The Princess Mary, Princess Royal and Countess of Harewood
In 1922 she married Henry, Viscount Lascelles, a man 15 years her senior at Wesminster Abbey. At first they made their home at Goldsborough Hall, near Knaresborough. Seven years after their wedding, Lord Lascelles succeeded his father as the sixth Earl of Harewood and they moved into Harewood House. Princess Mary loved Yorkshire and she was known as the 'Yorkshire Princess'. They had two sons, George the present Earl of Harewood, born in 1922 and Gerald born in 1923.

Mary, Princess Royal, 1935Follow the links to learn more about this woman, the first daughter of the first Windsors. A woman of real substance, dignity, devotion. And quite the handsome lass, as well. Princess Di was not the first lovely lady in the British Royal family of Windsors. The Princess Mary, Princess Royal and Countess of Harewood was that lady.

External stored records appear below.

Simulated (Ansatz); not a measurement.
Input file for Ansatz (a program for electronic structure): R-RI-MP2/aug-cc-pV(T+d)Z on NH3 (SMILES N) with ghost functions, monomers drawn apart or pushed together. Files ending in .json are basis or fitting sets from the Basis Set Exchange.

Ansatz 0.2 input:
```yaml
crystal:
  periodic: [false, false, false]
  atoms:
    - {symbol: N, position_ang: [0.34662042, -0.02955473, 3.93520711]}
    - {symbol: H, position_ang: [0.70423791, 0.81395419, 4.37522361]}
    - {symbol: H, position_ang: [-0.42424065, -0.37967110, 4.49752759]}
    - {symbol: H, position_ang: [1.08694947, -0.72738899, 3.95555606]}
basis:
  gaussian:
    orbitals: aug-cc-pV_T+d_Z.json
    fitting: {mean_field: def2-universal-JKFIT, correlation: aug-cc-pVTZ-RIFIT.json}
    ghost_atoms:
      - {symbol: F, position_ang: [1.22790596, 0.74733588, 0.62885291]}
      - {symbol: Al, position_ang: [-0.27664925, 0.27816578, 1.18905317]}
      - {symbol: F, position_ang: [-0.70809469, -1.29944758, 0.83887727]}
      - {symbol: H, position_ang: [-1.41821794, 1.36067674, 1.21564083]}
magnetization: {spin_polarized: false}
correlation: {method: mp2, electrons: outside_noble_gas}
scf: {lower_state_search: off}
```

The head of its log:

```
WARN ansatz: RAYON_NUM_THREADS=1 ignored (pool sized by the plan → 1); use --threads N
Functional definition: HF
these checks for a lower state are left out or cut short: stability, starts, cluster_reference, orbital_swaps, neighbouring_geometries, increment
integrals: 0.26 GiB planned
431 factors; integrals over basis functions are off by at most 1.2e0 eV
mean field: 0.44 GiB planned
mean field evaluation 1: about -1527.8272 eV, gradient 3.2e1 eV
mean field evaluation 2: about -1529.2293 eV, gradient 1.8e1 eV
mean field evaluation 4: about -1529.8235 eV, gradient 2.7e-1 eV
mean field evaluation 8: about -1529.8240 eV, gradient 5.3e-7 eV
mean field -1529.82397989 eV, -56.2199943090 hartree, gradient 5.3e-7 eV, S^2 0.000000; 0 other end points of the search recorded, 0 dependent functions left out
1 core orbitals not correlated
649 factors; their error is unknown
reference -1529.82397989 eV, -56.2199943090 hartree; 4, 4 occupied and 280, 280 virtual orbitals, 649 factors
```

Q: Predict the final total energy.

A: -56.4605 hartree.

The Princess Mary, Princess Royal and Countess of Harewood at Google


Joubert said...

I suppose I should not be surprised by this post since you're a history scholar. The Saxe Coburg Hohenzollern Battenberg aka Mountbatten Windsor women were handsome but the men all seemed to be chinless wonders. Maybe it's because a long face and small chin suits females but not males.

benning said...

Just look at Georges V & VI. The big, pale eyes in those long narrow faces. Poor Chuck didn't have a chance.

WomanHonorThyself said...

A woman of real substance, dignity, devotion. ..where are those women Benning?..nice post!

Gayle said...

That was quite interesting as I love history but haven't really read much about the Windsors.

I think it's very cruel of the press to point out that they are "horse-faced". It's not like people get to pick out what they're going to look like before they are born. This society is far too looks conscious! Far more stock should be put in a person's character instead of a person's looks.

benning said...

The modern press has gotten very ugly.

shoprat said...

A lot of journalists and historians can't bring themselves to praise Royalty. Many of them were praiseworthy, and when they do their jobs they can make a big difference. Queen Victoria was mocked as a puritanical prude, but look what she did with the British Empire and its culture. Even in a Constitutional monarchy the person on the throne could make a big difference.

Batya said...

Great post. History made fun.
Liz II's younger kids are better looking.

benning said...

But you'll notice the Princes, William and Harry, both have the narrow heads of the Windsor men.

Brooke said...

You are right, Benning. The press just loves to get down and dirty.

I suppose it's easy to pick on dead royalty.